Welcome to the 13th installment of Twisted Web in 60 seconds. For a while, I've been writing about how you can implement pages by working with the Twisted Web resource model. The very first example I showed you used an existing Resource subclass to serve static content from the filesystem. In this installment, I'll show you how to use WSGIResource, another existing Resource subclass which lets you serve WSGI applications in a Twisted Web server.




First, a few things about WSGIResource. It is a multithreaded WSGI container. Like any other WSGI container, you can't do anything asynchronous in your WSGI applications, even though this is a Twisted WSGI container. In the latest release of Twisted as of this post, 8.2, WSGIResource also has a few significant bugs. These are fixed in trunk (and the fixes will be included in 9.0), so if you want to play around with WSGI in any significant way, you probably want trunk for now.




The first new thing in this example is the import of WSGIResource:



  from twisted.web.wsgi import WSGIResource



Nothing too surprising there. We still need one of the other usual suspects, too:



  from twisted.internet import reactor



You'll see why in a minute. Next, we need a WSGI application. Here's a really simple one just to get things going:



  def application(environ, start_response):
     start_response('200 OK', [('Content-type', 'text/plain')])
     return ['Hello, world!']



If this doesn't make sense to you, take a look at one of these fine tutorials. Otherwise, or once you're done with that, the next step is to create a WSGIResource instance - as this is going to be another rpy script example.



  resource = WSGIResource(reactor, reactor.getThreadPool(), application)



I need to dwell on this line for a minute. The first parameter passed to WSGIResource is the reactor. Despite the fact that the reactor is global and any code that wants it can always just import it (as, in fact, this rpy script simply does itself), passing it around as a parameter leaves the door open for certain future possibilities. For example, having more than one reactor. There are also testing implications. Consider how much easier it is to unit test a function that accepts a reactor - perhaps a mock reactor specially constructed to make your tests easy to write ;) - rather than importing the real global reactor. Anyhow, that's why WSGIResource requires you to pass the reactor to it.




The second parameter passed to WSGIResource is a thread pool. WSGIResource uses this to actually call the application object passed in to it. To keep this example short, I'm passing in the reactor's internal threadpool here, letting me skip its creation and shutdown-time destruction. For finer control over how many WSGI requests are served in parallel, you may want to create your own thread pool to use with your WSGIResource. But for simple testing, using the reactor's is fine (although I'm cheating here a little - I apologize - getThreadPool is a new API, not present in 8.2: you need trunk for this example to work; please ask Chris Armstrong to release 9.0 already).




The final argument is the application object. This is pretty typical of how WSGI containers work.




The example, sans interruption:



  from twisted.web.wsgi import WSGIResource
 from twisted.internet import reactor

 def application(environ, start_response):
     start_response('200 OK', [('Content-type', 'text/plain')])
      return ['Hello, world!']

 resource = WSGIResource(reactor, reactor.getThreadPool(), application)

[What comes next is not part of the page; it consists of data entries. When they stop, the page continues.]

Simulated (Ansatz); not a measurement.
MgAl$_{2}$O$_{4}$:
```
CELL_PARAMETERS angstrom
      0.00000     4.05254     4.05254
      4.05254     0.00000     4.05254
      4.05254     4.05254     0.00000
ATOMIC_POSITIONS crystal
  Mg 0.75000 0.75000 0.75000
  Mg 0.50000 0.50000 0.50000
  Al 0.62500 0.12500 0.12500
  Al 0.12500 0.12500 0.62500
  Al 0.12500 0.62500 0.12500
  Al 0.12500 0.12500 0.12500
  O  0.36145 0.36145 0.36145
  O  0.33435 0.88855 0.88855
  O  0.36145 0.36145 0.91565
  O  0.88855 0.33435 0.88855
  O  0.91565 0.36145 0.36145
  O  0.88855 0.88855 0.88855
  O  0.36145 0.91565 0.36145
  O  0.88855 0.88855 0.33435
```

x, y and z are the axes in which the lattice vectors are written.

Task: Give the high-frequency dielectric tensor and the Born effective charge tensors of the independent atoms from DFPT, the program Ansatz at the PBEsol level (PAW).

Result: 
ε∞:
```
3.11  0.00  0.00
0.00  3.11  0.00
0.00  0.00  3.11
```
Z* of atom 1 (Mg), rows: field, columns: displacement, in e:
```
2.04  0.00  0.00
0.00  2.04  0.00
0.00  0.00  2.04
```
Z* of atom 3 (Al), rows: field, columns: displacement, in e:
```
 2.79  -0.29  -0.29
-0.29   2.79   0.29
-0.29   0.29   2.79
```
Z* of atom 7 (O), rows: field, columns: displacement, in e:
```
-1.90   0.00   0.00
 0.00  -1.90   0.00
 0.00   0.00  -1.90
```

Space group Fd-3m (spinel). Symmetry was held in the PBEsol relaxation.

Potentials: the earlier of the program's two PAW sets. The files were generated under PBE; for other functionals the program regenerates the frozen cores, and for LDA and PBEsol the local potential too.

Up to the point where the WSGIResource instance defined here exists in the resource hierarchy, the normal resource traversal rules apply - getChild will be called to handle each segment. Once the WSGIResource is encountered, though, that process stops and all further URL handling is the responsibility of the WSGI application. Of course this application does nothing with the URL, so you won't be able to tell that.




Oh, and as was the case with the first static file example, there's also a command line option you can use to avoid a lot of this. If you just put the above application function, without all of the WSGIResource stuff, into a file, say, foo.py, then you can launch a roughly equivalent server like this:



  $ twistd -n web --wsgi foo.application



Tune in next time, when I'll discuss HTTP authentication.

Thursday, October 22, 2009

Twisted Web in 60 seconds: logging errors


Welcome to the twelfth installment of "Twisted Web in 60 seconds". The previous installment created a server which dealt with response errors by aborting response generation, potentially avoiding pointless work. However, it did this silently for any error. In this installment, I'll modify the previous example so that it logs each failed response.




This example will use the Twisted API for logging errors. As I mentioned in the first post covering Deferreds, errbacks are passed an error. In the previous example, the _responseFailed errback accepted this error as a parameter but ignored it. The only way this example will differ is that this _responseFailed will use that error parameter to log a message.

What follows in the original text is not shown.